Under Fire: “Vague” email policy could be seeing a change

Tyler Prochazka

After discovering the Foundation for Individual Rights in Education, or FIRE, had given WKU a red light rating for what it deemed a violation of freedom of speech in the WKU student handbook, the Student Government Association has taken steps to remedy the situation.

FIRE is a non-profit organization that looks at university policies to see if there are violations of individual rights.

The controversy arose after FIRE issued a red light rating because of the email section of the student handbook. FIRE said it is overly vague and encroaches on students’ right to express themselves.

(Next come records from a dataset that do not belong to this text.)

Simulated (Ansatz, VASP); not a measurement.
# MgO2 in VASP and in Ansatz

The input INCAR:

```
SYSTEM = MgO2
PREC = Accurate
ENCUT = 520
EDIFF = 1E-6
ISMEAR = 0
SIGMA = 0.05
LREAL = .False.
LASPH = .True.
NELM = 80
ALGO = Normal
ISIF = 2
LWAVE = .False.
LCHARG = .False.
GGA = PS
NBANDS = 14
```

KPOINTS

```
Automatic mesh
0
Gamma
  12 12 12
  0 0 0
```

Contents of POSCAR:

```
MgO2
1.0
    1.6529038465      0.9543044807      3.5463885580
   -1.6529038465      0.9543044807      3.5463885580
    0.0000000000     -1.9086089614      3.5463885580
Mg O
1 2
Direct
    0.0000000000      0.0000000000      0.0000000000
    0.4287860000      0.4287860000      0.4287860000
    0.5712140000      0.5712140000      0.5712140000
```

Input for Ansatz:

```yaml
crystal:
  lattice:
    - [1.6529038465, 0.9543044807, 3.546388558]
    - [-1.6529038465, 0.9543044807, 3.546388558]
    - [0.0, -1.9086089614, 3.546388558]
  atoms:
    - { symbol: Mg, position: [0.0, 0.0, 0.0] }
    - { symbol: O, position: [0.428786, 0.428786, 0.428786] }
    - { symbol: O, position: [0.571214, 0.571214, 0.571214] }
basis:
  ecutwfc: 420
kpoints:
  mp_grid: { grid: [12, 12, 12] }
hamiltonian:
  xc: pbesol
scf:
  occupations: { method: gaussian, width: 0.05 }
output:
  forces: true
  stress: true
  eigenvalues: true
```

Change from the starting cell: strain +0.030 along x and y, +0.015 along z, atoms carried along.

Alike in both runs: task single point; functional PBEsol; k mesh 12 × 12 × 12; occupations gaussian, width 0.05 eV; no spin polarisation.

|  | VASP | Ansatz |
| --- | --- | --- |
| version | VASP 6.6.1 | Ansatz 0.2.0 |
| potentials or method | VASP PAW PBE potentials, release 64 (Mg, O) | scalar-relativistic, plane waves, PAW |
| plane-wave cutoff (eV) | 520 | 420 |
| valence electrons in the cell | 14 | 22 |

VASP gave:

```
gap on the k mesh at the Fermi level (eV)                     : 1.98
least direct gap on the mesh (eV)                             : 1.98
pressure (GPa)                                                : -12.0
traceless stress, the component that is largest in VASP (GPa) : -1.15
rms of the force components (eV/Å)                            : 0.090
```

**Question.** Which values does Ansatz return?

Under the “Computer Systems Security” section of the handbook, students are warned their “e-mail resources” may be “revoked at any time for inappropriate conduct.” This includes materials “reasonably likely to be perceived as offensive based on race, national origin, sex, sexual orientation, age, disability, religious or political beliefs.”

The policy further states “advocating religious or political opinions” also could be considered inappropriate conduct.

Laura Harper, SGA’s director of public relations, crafted a resolution to support amending the offending policy. The resolution, titled Resolution 3-13-F, has already passed in SGA with only one dissenting vote.

However, this resolution does not amend the policy on its own. It only shows SGA’s support of amending the internet usage policies “to promote freedom of speech” and indicates SGA’s intention to negotiate with WKU over how the policy is written.

“If they wish to limit something, they need to explicitly state what in particular they are trying to limit and we can come to grounds together as the policy is revised to figure out whether that would be acceptable or not,” Harper said before the vote on the resolution.

Harper said emails in the religious, gender or art studies departments all “deal with content that could be deemed offensive on a daily basis.”

“We are not the Supreme Court. We don’t have to judge it as the Supreme Court would for us to see it as problematic,” Harper said.

Howard Bailey, vice president for Student Affairs, said before SGA began discussing the issue, his staff had already highlighted the email policy for further review and that he is willing to discuss how to change the policy.

While the policy is technically in the handbook, Bailey said he does not know of any student who has been reprimanded under this specific policy.

Bailey said the intent of the policy was not to stifle speech but rather to protect certain groups from hate crimes.

“The intent was that you not use our email to design a way to do harm to one of these groups,” Bailey said.

Referring to the “reasonably likely to be perceived as offensive” language in the policy, Bailey said he was also uncomfortable with how the policy was worded and that people have the freedom to say “hateful things.”

“Hate speech should be challenged with other speech, not suppressed,” he said.

Even if WKU wanted to reprimand students for violating this policy, staff members of Information Technology said it does not have the resources or interest for preemptively monitoring students’ emails.

“We have neither the time, the resources nor the inclination to be the internet police,” Bob Owen, vice president for Information Technology, said.

Owen said that the IT division has the technical capabilities to read the text of a student’s email, but they will only do this if asked by Judicial Affairs.

Any investigation into email would be conducted by a system administrator and would be overseen by Owen and Gordon Johnson, the associate vice president of IT, Owen said.

“We don’t go into anybody’s email accounts without authorization,” Owen said.

If Judicial Affairs asks for technical information as part of an investigation, Owen said IT has some ability to determine whether a student logged into WKU’s internet network at a certain time. The logs of internet activity only go back for one to two months, he said.

“There is very little we can do, and these types of things don’t hit our radar very often,” Owen said.

Although there have been no punishments of students who violated this policy, Harper said the fact that it exists in the handbook damages WKU’s reputation and harms students’ willingness to express themselves.

“Having a code in place that potentially limits (free speech) is enough in itself, I think, to chill speech,” Harper said.